3 of This Week’s Biggest Surprises in Tech: Apple Inc. (AAPL), Texas Instruments Incorporated (TXN), and More

Say what you want about the tech sector, but it’s never boring. Any given week will keep tech investors flooded with product announcements, earnings surprises, and crazy strategy shifts that absolutely nobody saw coming.

These are three of the most shocking pieces of tech news this week.

Apple Inc. (NASDAQ:AAPL)1. iPrefs
Apple Inc. (NASDAQ:AAPL)
is sitting on a $137 billion pile of cash, and plenty of outsiders want to give the company some helpful advice on what to do with it. Hedge fund Greenlight Capital’s David Einhorn goes the extra mile.
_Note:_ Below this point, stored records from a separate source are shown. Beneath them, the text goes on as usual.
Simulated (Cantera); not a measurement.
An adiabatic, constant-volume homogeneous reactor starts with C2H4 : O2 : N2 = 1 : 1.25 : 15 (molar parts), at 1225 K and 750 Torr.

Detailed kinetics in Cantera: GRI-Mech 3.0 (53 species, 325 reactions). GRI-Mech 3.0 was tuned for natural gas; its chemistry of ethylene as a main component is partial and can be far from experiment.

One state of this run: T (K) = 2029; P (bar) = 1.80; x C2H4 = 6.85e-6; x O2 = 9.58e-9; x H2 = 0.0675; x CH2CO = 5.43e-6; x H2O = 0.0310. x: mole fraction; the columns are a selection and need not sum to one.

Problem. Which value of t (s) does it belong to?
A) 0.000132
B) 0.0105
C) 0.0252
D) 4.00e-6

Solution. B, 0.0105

Einhorn recently filed a federal lawsuit to stop Apple Inc. (NASDAQ:AAPL) from making it harder to issue preferred stock. This week, he held a press conference (!) to explain why this is a good idea. Not only that, but he also came up with a catchy new name for a pretty basic financial instrument.

His so-called iPrefs would be bite-sized preferred share companions to regular Apple Inc. (NASDAQ:AAPL) shares. They’d trade close to their $50 face value on the open market and would be tied to a perpetual 4% dividend yield.

This way, Apple investors could choose to buy regular shares for capital appreciation or iPrefs for a meaty yield. Income investors don’t have to compromise their investments with share-price concerns, growth and value traders wouldn’t worry about a static and largely separate dividend-focused issue, and Apple Inc. (NASDAQ:AAPL) gets to offer bond-like investment vehicles that are actually equities, not debt. Everybody wins, and Einhorn expects the plan to boost Apple’s total value by $150 per common share.

The lawsuit looks like a smokescreen, more of a spotlight grabber than an actual business move. That iPrefs moniker only underscores just how media-friendly Einhorn is trying to be. That said, Einhorn had his day in court and shareholders won’t get to vote on Apple Inc. (NASDAQ:AAPL)’s blank-check preferred-stock policy this time.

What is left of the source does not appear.